Thursday was rather odd. One week on from historically bad local election results, with national polls pointing to a similar disaster on June 8th, Betfair punters moved Labour’s odds in a positive direction. Granted, that improvement was extremely marginal and doesn’t even begin to signal a change in the likely general election result, but the numbers are noteworthy. Their odds for Most Seats fell from 46.0 to 29.0 and for an Overall Majority from 190.0 to 46.0.
More significantly, by accident or design, Labour enjoyed a decent news cycle. For once, the central topic was not Corbyn’s hopelessness or unelectability. The leak of their manifesto dominated headlines and was the main talking point on both Newsnight and Question Time. This is priceless publicity – the document will probably get more attention this weekend than Ed Miliband’s managed to during the entire 2015 campaign.
Besides predictable derision from the Tories – using all their favourite lines of attack about unfunded promises, misplaced idealism and the 1970s – the reaction was pretty positive. Labour reps on both those set-piece shows fared well. Diane Abbott was nowhere to be seen.
Love it or hate it, the most radical Labour manifesto in living memory is a great talking point. The principles are clear and the policies – on the surface at least – are popular. 71% support banning zero hours contracts. 52% renationalising the railways. 49% the energy industry. Abolishing tuition fees seems certain to sweep the education vote. Nationalising bus services will have local appeal.
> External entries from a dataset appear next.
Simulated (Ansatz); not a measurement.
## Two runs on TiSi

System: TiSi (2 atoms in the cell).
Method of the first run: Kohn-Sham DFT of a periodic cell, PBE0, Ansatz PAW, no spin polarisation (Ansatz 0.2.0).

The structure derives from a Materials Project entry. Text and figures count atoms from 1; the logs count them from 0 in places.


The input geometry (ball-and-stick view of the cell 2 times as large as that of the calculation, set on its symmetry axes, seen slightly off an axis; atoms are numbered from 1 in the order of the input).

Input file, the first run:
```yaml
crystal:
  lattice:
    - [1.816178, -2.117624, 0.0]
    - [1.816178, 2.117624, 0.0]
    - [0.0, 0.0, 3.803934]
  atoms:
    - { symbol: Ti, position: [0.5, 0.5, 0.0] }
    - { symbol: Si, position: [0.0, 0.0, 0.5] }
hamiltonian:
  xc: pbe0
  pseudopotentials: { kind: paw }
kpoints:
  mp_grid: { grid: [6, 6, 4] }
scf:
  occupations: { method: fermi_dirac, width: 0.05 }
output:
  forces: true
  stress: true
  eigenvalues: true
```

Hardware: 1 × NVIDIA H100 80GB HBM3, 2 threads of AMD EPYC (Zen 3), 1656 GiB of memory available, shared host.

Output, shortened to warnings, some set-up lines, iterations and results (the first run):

None of that is going to change the course of this election and propel Jeremy Corbyn to Number 10 – it is far too late to change entrenched opinions – but it could mark a turning point. It is precisely what the crisis-ridden party needs. The warm response from a broad range of progressives, including plenty who are normally hostile to the current Labour leadership, reminds them that unity is possible.